Skip to main content
A well-structured .xml sitemap is an essential component when using Website in Agents. It ensures that all the important pages of your website are included in the crawl, helping your AI Agent access the most relevant content

Why is a sitemap important?

A sitemap is like a roadmap for the Website functionality in your Agent. You can easily add the information from your website via the Website feature.
A sitemap lists all the URLs on your website that you want Watermelon to access. By uploading a well-organized sitemap, you ensure that Watermelon knows exactly which pages to crawl and integrate into your AI Agent’s knowledge base. 
With a properly set up sitemap, Watermelon can:
  • Access all key pages: Ensure important pages (like product pages, FAQs, or blogs) are included.
  • Save time: Instead of manually adding individual URLs, you can use your sitemap to automatically fetch a list of all your key URLs.
  • Ensure content accuracy: A sitemap ensures that your AI Agent stays up to date with the most current version of your website’s content.

How to set up a sitemap

Setting up a sitemap is relatively easy, and there are various tools available to help you create one. Here are a few options:
  • CMS Plugins: Many content management systems (CMS) like WordPress have plugins (e.g., Yoast SEO, All in One SEO) that automatically generate an XML sitemap for your site.
  • Online Tools: You can also use free online sitemap generators like XML-sitemaps.com to create a sitemap quickly.
  • Manual Creation: If you’re comfortable with code, you can create a custom XML sitemap manually. For detailed instructions, see Google’s official guide on sitemaps.
Once your sitemap is ready, you can upload it to Website in Agents for quick and accurate crawling of your website’s content.
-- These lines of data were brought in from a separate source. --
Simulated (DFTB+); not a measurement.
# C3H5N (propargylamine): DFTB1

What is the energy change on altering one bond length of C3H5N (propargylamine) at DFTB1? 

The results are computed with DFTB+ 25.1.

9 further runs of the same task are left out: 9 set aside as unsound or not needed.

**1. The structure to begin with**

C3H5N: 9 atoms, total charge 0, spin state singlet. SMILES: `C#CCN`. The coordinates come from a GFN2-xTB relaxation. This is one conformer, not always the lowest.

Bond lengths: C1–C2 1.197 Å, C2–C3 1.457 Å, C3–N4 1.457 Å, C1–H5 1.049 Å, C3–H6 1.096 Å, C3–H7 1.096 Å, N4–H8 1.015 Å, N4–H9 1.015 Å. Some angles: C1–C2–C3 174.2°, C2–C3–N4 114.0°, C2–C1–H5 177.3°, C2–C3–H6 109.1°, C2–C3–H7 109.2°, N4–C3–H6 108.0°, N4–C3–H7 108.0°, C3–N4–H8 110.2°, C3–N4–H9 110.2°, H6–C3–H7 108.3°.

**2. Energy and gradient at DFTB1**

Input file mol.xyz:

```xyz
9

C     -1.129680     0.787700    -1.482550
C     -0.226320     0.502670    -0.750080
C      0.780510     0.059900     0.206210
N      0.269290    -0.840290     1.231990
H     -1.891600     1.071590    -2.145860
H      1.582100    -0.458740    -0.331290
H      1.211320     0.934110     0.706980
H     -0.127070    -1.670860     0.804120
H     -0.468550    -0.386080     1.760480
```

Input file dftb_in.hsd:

Best practices for an effective sitemap

1. Only include important pages

Ensure your sitemap contains the most relevant and important pages you want Watermelon to access. Avoid including URLs for irrelevant or duplicate content (such as filtered versions of the same page or admin pages). Examples of important pages to include:
  • Home page
  • Product or service pages
  • Blog and FAQ sections
  • Contact and pricing pages

2. Create a clean and simple URL structure in your .xml sitemap

Sitemaps should follow a clear and organized URL structure. Make sure your URLs are clean, concise, and easy to understand. It’s recommended to use a structure similar to the one shown below.
<?xml version="1.0" encoding="UTF-8"?>
<urlset xmlns="http://www.sitemaps.org/schemas/sitemap/0.9">
  <url>
    <loc>https://www.example.com/foo.html</loc>
    <lastmod>2022-06-04</lastmod>
  </url>
</urlset>

3. Descriptive URLs

Make sure your URLs are clear and describe the content of the page. For example, use /blog/best-practices-for-AI Agent rather than /page?id=12345. This helps both Watermelon and search engines understand what each page is about.

4. Limit the size of your sitemap

Depending on your license, you have a limit on the amount of crawls per month. It’s recommended to take this into consideration when creating your Agent. If you have a large website, a sitemap can include many URLs, then it’s recommended to limit each sitemap to 50,000 URLs or 50MB in size to avoid performance issues. Consider splitting it into multiple sitemaps to make it easier for Watermelon to handle.
If your website contains a lot of product pages, we’d recommend to add these into a xml-feed other pages can be added via a sitemap. As a xml-feed reads product details better than the Website functionality.
For more information, see Google’s guidelines on sitemap limits.

5. Keep your sitemap updated

Whenever you add, remove, or change content on your website, make sure to update your sitemap. This ensures that Watermelon is always accessing the latest version of your site.

6. Avoid adding blocked URLs

Ensure that your sitemap doesn’t include any URLs that are blocked by robots.txt or have a “noindex” tag. These pages won’t be crawled, which could lead to incomplete knowledge for your AI Agent.